Colour Contrasting

Choosing contrasting colours can define your room. There are different types of contrast.   There’s contrast of light and dark colours, cold and warm colours, contrasting hues and contrast of saturation.

Choose your colour scheme by varying the brightness of your chosen colour. Darken the colour with black, or lighten them with white to create various shades for your colour palette.

In the example below, the silver-grey Busby kitchen units have a contrasting bianco river work surface and splashbacks, as well as a dark grey wall. Subtle accent colours can be implemented in this type of colour scheme with the use of accessories and appliances.



If you have a preference to colours, such as reds, oranges and pinks then these are known as warm colours. These types of colours make a room feel cosy but make sure you counter the colour with lots of light, or you risk making the room too dark.

The kitchen below shows how a splash of colour, like a deep red can bring warmth to a room. The red brick adds to this and is a great contrast to the lighter colour units and white subway tiles.

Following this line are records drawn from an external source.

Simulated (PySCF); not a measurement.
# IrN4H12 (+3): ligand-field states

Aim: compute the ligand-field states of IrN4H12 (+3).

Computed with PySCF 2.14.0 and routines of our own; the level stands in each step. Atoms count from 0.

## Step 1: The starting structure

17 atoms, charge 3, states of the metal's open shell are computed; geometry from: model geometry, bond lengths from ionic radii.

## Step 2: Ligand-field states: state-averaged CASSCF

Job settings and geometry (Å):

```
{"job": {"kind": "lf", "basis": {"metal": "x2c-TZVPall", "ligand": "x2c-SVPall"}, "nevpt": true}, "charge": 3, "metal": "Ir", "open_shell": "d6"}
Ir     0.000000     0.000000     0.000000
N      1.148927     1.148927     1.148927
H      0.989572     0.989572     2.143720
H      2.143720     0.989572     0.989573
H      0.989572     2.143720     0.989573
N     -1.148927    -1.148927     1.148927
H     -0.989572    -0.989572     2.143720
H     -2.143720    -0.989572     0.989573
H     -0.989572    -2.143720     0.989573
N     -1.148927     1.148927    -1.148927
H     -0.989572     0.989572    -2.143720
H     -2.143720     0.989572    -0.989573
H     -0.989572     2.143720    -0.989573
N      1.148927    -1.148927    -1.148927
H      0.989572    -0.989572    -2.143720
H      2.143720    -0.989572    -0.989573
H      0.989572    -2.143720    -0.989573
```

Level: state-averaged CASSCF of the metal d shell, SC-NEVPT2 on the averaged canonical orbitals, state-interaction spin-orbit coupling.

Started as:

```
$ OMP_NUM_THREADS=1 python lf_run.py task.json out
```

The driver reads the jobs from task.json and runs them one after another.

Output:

Contrasting hues can vary and the further colours are from each other in the colour wheel, the greater the contrast. Examples of contrasting hues may be yellow and blue or green and red.

The Esker bedroom below shows a blue/yellow contrast. Items such as the cushions and lights create a subtle splash of colour.



The intensity of a colour may be referred to as the saturation. Using blacks, whites, or greys a colour can be subdued to create various shades.

The open plan kitchen below is an example of this with different intensities of the colour green. The two units are shown in copse green and trench coat grey.